Federal prosecutors in Manhattan said Kareem Serageldin, the financial company's former managing director and global head of structured credit, was slated to receive nearly $7 million in compensation in 2007 before the company learned about the fraud and withheld $5.2 million of his pay. The fraud was blamed as part of the reason the company was forced to take a $2.65 billion write-down of its 2007 year-end financial results. "It is a tale of greed run amok," U.S. Attorney Preet Bharara said. "They papered over more than a half billion dollars in subprime mortgage-related losses to secure for themselves a big payday at the same time that many people were losing their homes and their jobs."

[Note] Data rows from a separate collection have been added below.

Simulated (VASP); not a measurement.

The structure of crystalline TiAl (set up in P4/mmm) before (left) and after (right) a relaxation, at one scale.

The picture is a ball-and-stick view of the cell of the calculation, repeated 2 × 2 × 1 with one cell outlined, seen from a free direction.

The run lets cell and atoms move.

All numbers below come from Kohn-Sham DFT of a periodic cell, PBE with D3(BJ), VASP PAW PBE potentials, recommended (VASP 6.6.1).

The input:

Serageldin, 38, a U.S. citizen living in England, wasn't in custody and there were no immediate plans to seek his extradition on charges of conspiracy, falsifying books and records, and wire fraud, all of which carry a potential penalty of 45 years in prison, Bharara said. "I would encourage him to come to the United States and answer the charges against him," the prosecutor said. Meanwhile, David Higgs, 42, a former London-based managing director and a citizen of the United Kingdom, and Salmaan Siddiqui, 31, of McLean, Va., a former trader with the investment firm in Manhattan, seemed eager to identify others as they entered their pleas in U.S. District Court in Manhattan to conspiracy charges.
The criminal prosecution was one of the first to target those who sold complex investments called collateralized debt obligations that were based on the valuations of mortgages. The securities — baskets of mortgage bonds — have been blamed by some for contributing to the housing bubble and its spectacular collapse. The probe — which focuses on activities in 2007 and 2008 — centers on exaggerations that brokers made about the value of subprime mortgage securities. Authorities say brokers enticed investors to pour money into the securities market for subprime mortgages by making the market sound healthy.
The ensuing subprime mortgage crisis fueled the financial meltdown in the fall of 2008 that pushed the U.S. into the most severe recession since the Great Depression of the 1930s. After their pleas, Higgs and Siddiqui were freed on $500,000 bail. Higgs was permitted to cooperate from his home in England; Siddiqui can travel the country.